9/11 changed everything — or did it?

According to a recent Pew poll, 97 percent of American adults said they remember where they were when the Sept. 11, 2001, attacks occurred.

I sure do: I was teaching an introductory course in American government. When I left for class, television stations were reporting that a commercial plane apparently crashed by accident into one of the Twin Towers in Downtown Manhattan; by the time class ended, both towers had fallen and the Pentagon was in flames.

There will be many tributes this week and next to those who died 10 years ago. We will revisit the horror, the sorrow, and the shock of the attacks. Wreaths will be laid, speeches given. But as we pause a decade later to honor the dead, will we stop to more fully consider how the intervening 10 years transformed us as a nation?
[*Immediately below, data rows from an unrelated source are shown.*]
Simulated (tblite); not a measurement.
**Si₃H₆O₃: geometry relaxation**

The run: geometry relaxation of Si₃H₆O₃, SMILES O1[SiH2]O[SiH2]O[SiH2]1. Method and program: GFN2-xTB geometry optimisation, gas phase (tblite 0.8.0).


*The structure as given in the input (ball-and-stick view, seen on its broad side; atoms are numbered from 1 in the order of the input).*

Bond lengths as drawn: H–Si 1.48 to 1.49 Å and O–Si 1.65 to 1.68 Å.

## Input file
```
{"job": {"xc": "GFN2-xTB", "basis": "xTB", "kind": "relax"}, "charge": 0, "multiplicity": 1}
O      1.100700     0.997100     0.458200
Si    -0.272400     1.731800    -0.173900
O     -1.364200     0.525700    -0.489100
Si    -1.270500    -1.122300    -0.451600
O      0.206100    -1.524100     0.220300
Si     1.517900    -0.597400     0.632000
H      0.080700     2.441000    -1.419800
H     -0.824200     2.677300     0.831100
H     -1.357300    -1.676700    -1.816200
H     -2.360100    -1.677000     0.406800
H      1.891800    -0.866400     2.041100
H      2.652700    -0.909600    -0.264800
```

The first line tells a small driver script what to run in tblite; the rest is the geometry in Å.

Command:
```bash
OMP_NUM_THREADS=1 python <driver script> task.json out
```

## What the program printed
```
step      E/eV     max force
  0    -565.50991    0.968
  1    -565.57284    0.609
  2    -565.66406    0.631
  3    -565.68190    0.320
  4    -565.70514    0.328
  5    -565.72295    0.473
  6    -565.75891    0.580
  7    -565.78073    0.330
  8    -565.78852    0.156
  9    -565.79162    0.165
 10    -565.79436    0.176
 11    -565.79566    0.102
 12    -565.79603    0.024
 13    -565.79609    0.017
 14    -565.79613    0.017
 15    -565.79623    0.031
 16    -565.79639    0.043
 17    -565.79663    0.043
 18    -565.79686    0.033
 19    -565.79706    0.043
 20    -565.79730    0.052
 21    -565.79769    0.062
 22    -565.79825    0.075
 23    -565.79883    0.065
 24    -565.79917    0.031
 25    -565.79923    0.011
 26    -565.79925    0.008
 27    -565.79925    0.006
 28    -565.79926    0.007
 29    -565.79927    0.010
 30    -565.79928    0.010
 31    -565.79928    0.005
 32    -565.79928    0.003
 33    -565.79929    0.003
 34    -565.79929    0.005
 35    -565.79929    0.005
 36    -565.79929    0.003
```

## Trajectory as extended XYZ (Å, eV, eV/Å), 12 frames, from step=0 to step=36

We have become more cautious and suspicious, and there is evidence beyond the heightened security at airports. Most of us raised little to no objection to government searches of our phone records, or to increased electronic and video surveillance. Our passports now have embedded tracking devices. Freedom and privacy are often at odds with security, but never has that trade-off been made as plain as during the past decade.

Pre-Sept. 11 fears about border security have also escalated. In a nation that has long prided itself on welcoming the world's immigrants, many Americans now seem less certain about retaining our role as the beacon to which the world is drawn. Outsiders suddenly seem more exotic and, by extension, more threatening. There is loose, unfounded talk about surreptitious plans to impose Sharia law within America.

We also seem more unsure about the proper forward posture we should take around the globe. In terms of force, we have hardly hesitated to prosecute war or initiate violence. In the past year we have deployed killer drones in at least six nations: Iraq and Afghanistan, of course, but also Yemen, Somalia, Libya and Pakistan. At the same time, within a few short years after the fateful attacks, Americans scarred by the Bush administration's unnecessary and costly invasion of Iraq quickly have developed a rather low tolerance for full-scale war.

Sacrifice? The refusal to roll back President George W. Bush's pre- and post-Sept. 11 tax cuts, and President Barack Obama's later extension of those cuts, testifies to our unwillingness to bear the financial burden of paying for wars, be they covert or declared. Tributes that require words but not dollars cheapen talk of sacrifice, especially when defense spending nearly doubled during the past decade without the taxes to pay for it — an explosion in both the size of government and its debts curiously overlooked by tea party types. Slapping a "Support the troops" bumper sticker on a gas-guzzling SUV is patriotism on discount.

We pointed fingers at each other, too. With cause, liberals reminded conservatives that, sure, freedom isn't free — but that doesn't mean we ought to trample on our liberties in order to save them. With cause, conservatives reminded liberals that even if only a tiny fraction of Muslims become terrorists, that doesn't mean we should turn a blind, culturally relativist eye to the fact that in too many Islamic countries, women are regarded as second-class citizens. Neither side is without blame; both ought to know better.

We hear constantly that the Sept. 11 attacks "changed everything." But did they, really? Yes, much about our country and our citizenry changed. But not everything.

We briefly became a more unified people, but there is ample evidence that we are as divided today as ever. The attacks made us rethink our place in the world, but we remain the planet's lone superpower and continue to flex our hegemonic muscles accordingly. According to Pew, after the attacks, slightly more than half of Americans supported sacrificing civil liberties for security, whereas now slightly more than half hold the opposing view — but, overall, we remain split on the question of how to simultaneously protect ourselves and our values.

As we take time out in the coming days to remember that fateful, horrible day and to honor those who died, keep in mind that, for better or worse, Sept. 11 did change us — but not nearly as much as we might like to believe.